My mother grew up in that world, one where she was routinely called every racial curse you can think of -- anything but her actual name; a world where she has vivid memories of those "For Whites Only" and "For Coloreds Only" signs. A world where some White Americans became drunk off power and privilege by undermining and manipulating the laws. Or just ignoring them. Anything not to share power and space in America with colored folks. This is our America, our shared history.
What I remember about that "Freedom Ride" was how intense it was, how Black Alabama natives like Rose and Hank Sanders spoke so passionately, so clearly, about the right to be treated as human beings. How civil rights efforts are not merely for Black people, but for every American.
How right they were. Since the 1980s we've come to see issues like immigration and gay marriage as extensions of the work of the Civil Rights Movement. Or at least I do. Certainly the actions and language in the battles for immigration rights, for marriage equality, are a direct extension of the profound and loving vision of Dr. King.
Indeed I am so very clear I would not be writing this blog this very moment had it not been for the Civil Rights Movement, for the Voting Rights Act of 1965, and policies like Affirmative Action. Because my mother, single and working-class with a limited formal education, was forced to raise me in a Northern ghetto with barely anything. I inherited generations of poverty and misery that was passed like a family heirloom from my slave ancestors right to me.
As my mother told me yesterday when she learned of this new Supreme Court decision, "They know back in the old days ain't no Black people had nothing'." And the intention was to keep it that way, my mother said, and it seems to be that way again, she added.

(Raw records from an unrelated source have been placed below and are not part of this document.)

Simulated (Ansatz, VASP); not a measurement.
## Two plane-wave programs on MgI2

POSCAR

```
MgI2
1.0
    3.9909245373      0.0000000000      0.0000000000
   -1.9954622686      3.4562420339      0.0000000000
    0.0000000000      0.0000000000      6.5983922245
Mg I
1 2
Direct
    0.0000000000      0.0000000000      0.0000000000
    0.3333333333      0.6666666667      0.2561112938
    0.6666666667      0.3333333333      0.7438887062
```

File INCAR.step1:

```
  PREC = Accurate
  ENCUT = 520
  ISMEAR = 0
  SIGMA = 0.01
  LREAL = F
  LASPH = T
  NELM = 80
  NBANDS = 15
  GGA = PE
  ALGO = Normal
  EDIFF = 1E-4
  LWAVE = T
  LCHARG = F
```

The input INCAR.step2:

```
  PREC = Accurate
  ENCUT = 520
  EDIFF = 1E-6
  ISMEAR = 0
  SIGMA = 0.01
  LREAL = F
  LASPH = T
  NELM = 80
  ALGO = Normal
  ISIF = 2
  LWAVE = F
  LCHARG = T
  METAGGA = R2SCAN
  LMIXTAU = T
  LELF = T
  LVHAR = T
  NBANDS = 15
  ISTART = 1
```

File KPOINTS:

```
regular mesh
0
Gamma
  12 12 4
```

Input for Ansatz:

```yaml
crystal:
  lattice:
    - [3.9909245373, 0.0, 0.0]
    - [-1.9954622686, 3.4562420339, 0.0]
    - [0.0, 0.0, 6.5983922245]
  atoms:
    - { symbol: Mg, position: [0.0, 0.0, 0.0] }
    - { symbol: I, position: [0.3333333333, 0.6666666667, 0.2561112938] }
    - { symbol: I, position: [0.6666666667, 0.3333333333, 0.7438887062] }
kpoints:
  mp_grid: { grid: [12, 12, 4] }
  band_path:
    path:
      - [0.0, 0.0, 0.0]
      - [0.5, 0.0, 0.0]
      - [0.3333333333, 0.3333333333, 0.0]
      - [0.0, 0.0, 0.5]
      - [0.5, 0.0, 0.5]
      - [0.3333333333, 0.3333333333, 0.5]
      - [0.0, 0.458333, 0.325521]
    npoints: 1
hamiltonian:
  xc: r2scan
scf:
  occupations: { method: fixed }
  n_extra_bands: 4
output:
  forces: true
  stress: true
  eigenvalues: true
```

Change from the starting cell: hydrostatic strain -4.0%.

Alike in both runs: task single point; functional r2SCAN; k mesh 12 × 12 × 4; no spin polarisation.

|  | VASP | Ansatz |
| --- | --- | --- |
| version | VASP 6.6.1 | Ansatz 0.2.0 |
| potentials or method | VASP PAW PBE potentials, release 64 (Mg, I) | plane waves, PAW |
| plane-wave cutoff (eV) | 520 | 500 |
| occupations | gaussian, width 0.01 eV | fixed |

Yet the lives sacrificed, the work done, made it possible for poor children like me to have access to pathways many take for granted: a free lunch program at my public schools; a quality education my mother could not have fathomed in her childhood; a special initiative in my native New Jersey called the Educational Opportunity Fund for "disadvantaged students," without which I could have never afforded to attend Rutgers University; and a right to vote that I have exercised each year of my life since I turned 18, because my mother drilled into my head not to take it for granted, and because I've come to understand the historical weight of this singular act.
And little did I know, back in the day, as we drove from one Alabama county to another, to protect the vote, to assuage the fears of voters with sharp recollections of murders and house and church bombings in the 1950s and 1960s, that a generation later a black man named Barack Obama would be elected president of the United States. No Civil Rights Movement, no Voting Rights Act of 1965, and there would be no Barack Obama.
So you can imagine my reaction when I heard the United States Supreme Court on Tuesday effectively murdering the dream of Dr. King and many others by striking down the heart of the Voting Rights Act of 1965 by a 5-to-4 vote. This historic gesture now frees nine American states, mostly in the South, to change their election laws without advance federal approval. And it affects large black populations beyond the South, like Brooklyn, where I've lived half my life and where you can see the fruits of the Voting Rights Act by the healthy number of black elected officials in New York City's biggest borough.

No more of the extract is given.